Recurrent, a car industry analyst of electric vehicle (EV) battery health, on July 18 released its Q3 2022 Used Electric Car Market Report, revealing that price increases for used EVs are beating the consumer price index for all cars in the U.S.
The lack of new and used EV supply leads consumers to either add their name to long pre-order wait lists or pay more for used cars today.
EVs are increasing in value in the first year, which has led to “car flipping” — much like flipping houses for profit — and a surplus of like-new used cars to meet the demand of eager EV converts.
EV owners who purchased a new Ford Mustang Mach-E in late 2021 could have resold it for a profit of $10,000 to $20,000 in a matter of months, a trend that is still visible in the summer of 2022. Someone who bought a Tesla Model 3 in April 2021 has seen its value appreciate by $19,000 as of July 2022.
“Lots of factors are playing into this interest spike in used electric cars,” said Andrew Garberson, head of marketing at Recurrent, in a news release. “I don’t expect it to wane anytime soon because many of the contributors — unrelenting gas prices, new car supply shortages and dozens of exciting model releases — are not going to suddenly change, either. Once a secondary market is established, it does not normally disappear.”
Used Electric Vehicle Interest, Prices, Resales Heading Higher
A few additional key findings from the report include:
- Interest in used EVs is growing: In 2021, 50% of EV shoppers would be interested in a used EV and, just one year later, Recurrent’s latest survey puts that number closer to 80%.
- Used EV prices will remain high: The supply chain constraints, rising gas prices and equipment shortages all factor into this, and it might take 18 months until production backlogs clear and new facilities come online.
- Electric truck and SUV sales are breaking records: More people have preordered the all-electric Ford F-150 Lightning than all Nissan LEAFs ever sold in the U.S., and the Tesla Model Y crossover SUV is the best-selling EV.
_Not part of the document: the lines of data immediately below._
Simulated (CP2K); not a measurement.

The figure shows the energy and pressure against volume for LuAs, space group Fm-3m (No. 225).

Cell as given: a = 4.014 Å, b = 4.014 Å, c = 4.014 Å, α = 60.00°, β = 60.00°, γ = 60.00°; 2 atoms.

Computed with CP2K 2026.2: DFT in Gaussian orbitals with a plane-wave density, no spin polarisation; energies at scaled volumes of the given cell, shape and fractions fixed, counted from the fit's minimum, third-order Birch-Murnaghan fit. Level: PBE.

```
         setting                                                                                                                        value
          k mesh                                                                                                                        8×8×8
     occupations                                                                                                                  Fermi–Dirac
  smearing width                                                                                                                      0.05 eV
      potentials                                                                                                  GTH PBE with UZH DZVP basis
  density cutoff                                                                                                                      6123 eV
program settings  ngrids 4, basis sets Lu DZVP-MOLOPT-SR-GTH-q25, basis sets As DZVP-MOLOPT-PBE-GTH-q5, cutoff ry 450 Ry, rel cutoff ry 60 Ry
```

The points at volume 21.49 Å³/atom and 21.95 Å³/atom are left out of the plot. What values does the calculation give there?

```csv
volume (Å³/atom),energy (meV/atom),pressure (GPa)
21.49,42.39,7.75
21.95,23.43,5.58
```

- The rise of “car flipping” will continue despite attempts to block it: Savvy shoppers are scooping up new EVs and reselling them with low mileage. Restrictions on lease buyouts and vehicle resale will further limit the supply of secondhand EVs in coming years.
As a wave of U.S. drivers shifts from gas to electric motors, Recurrent started a free EV 101 course to educate new and prospective EV owners about how to properly care for their car and its battery. Over 800 people have already enrolled during the first two months.